The first Paleoindians exploring North Carolina faced these changing ecological conditions. They adapted and stayed. Some archaeologists think the earliest Paleoindians lived mostly on the Piedmont. More Clovis points turn up there than elsewhere in the state. In part, this pattern may hold because the Piedmont was an easier place to live than the colder Mountains. But it may also have to do with preservation, in that Paleoindian sites on the low-lying Coastal Plain may now be archaeologically invisible—having been inundated by rising sea levels or deeply buried in floodplain soils.

Archaeologists debate whether Paleoindians in North Carolina hunted megafauna. So far no definitive evidence—a Paleoindian site with stone tools and animal bones–has been found in this state. The humid air and the acid soils cause organic remains to decay quickly. Even without this kind of evidence, however, archaeologists can form hypotheses about Paleoindian lifeways by relying on other clues. As part of their research grab-bag, North Carolina archaeologists study ancient pollen and soil samples. This helps them understand what North Carolina’s environment was like and how it changed. Based on what they learn, archaeologists can infer what sorts of plants and animals could live here and thus would be available for people to eat.

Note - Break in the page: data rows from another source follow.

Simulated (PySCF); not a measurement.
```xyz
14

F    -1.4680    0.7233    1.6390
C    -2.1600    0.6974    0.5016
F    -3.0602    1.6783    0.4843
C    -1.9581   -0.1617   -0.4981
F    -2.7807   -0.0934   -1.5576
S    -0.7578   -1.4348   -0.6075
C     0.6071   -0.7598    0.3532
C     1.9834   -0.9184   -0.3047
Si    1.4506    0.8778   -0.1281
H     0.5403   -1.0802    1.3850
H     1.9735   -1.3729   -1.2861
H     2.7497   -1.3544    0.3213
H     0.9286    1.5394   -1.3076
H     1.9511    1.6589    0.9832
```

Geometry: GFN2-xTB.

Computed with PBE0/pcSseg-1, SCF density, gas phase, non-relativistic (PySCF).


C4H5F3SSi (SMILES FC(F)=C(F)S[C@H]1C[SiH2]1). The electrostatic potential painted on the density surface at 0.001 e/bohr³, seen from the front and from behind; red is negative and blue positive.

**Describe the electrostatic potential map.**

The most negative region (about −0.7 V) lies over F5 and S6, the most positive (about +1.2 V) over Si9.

In the West, Clovis culture Paleoindians may have depended mostly on megafauna for meat. But when they pushed east of the Mississippi River and into North Carolina, it is unlikely they did. The forested environments of the East seem to have fostered a more diverse diet, in which megafauna were taken less frequently, if at all. And as the Ice Age died, so did the megafauna. By 8500 BC all the Ice Age mammals were extinct. So thereafter the Paleoindians hunted only small and medium-sized game. They stalked the caribou until the herds wandered north. They also learned the ways of the deer and the bear.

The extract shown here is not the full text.